South Africa: the struggle against privatisation

FRFI 164 December 2001 / January 2002

Loyalty to the African National Congress (ANC) no longer makes sense to ordinary workers in their everyday life as they face the ANC government as an employer – a boss who attacks them at work and at home. The 15-year alliance between the Congress of South African Trade Unions (COSATU; the largest South African union federation, with 1.8 million members), the ANC (the ruling party) and the South African Communist Party (SACP), is under great strain.

On 29 and 30 August more than 5 million workers went on a two-day general strike called by COSATU against privatisation. Unlike in the UK, in South Africa political strikes are allowed if the long-winded procedures are followed under the terms of the Labour Relations Act (LRA). This is one of the gains made by the victory of the struggle against apartheid and the installation of a ‘worker-friendly’ government in 1994.

Today the honeymoon between government and organised labour is not only over but the marriage itself is under threat of dissolution as ANC policy increasingly moves to the right. When the ANC took over power it adopted a social programme called the Reconstruction and Development Programme (RDP), which was drawn up jointly with COSATU, the SACP and the progressive civics. But within two years the ANC abandoned this distributionist pro-worker programme and adopted the Growth, Employment and Redistribution Programme (GEAR), put together with the help of World Bank officials, which prioritised growth over redistribution and profit over people’s needs.

At the centre of GEAR is privatisation, trade liberalisation and reliance on foreign investment as an economic development strategy. Since GEAR was adopted more than a million jobs have been lost both in the private and public sector. Government social expenditure and company taxes have been reduced, with the result that the rich are literally getting richer and the poor poorer in the ‘new’ South Africa.

Recently organised labour has been facing direct attacks such as the amendments of the LRA to create a ‘flexible’ labour market, work on Sunday without overtime pay, exemptions from the LRA for employers who employ fewer than 50 workers etc. Public sector workers were forced to accept a 5% pay increment by a government using divide-and-rule tactics, political blackmail and brinkmanship. Fifteen workers were recently burnt to death locked inside a small Johannesburg factory due to the failure of government labour inspectors to enforce safety standards as deregulation replaces the protection of workers’ rights.

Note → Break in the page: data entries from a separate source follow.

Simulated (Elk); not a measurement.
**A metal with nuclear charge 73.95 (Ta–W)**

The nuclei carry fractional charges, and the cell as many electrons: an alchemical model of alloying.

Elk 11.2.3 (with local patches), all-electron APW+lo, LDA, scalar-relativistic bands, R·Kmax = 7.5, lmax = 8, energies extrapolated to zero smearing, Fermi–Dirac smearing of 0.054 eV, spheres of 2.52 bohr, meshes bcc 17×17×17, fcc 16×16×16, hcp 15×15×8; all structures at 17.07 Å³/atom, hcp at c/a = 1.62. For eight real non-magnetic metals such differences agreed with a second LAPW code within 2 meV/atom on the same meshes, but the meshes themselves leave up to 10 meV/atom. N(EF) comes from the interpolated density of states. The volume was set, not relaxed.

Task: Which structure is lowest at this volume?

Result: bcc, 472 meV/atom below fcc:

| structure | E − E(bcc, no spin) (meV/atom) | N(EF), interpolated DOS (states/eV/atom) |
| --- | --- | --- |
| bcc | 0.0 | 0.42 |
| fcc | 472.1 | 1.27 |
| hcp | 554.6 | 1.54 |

It was not an easy step for workers to go on a two-day strike. The bosses’ policy of ‘no work, no pay’ means that workers lost two days’ much-needed wages. Many workers also ran the risk of losing their jobs as employers get confident to attack workers given a boss-friendly government and an unemployment rate which stands at 38%. Striking against an ANC government is also not easy for workers because many of them risked their lives and livelihoods to put that government into power. Moreover, worker leaders in COSATU always endorse and glorify their alliance with the ANC and repeatedly talk about the need for South Africa to be internationally competitive and attract foreign investors. So, in a way, it did not make sense for the same leaders to suddenly say: go on strike for two days. Nonetheless, the workers heeded the call and went on strike.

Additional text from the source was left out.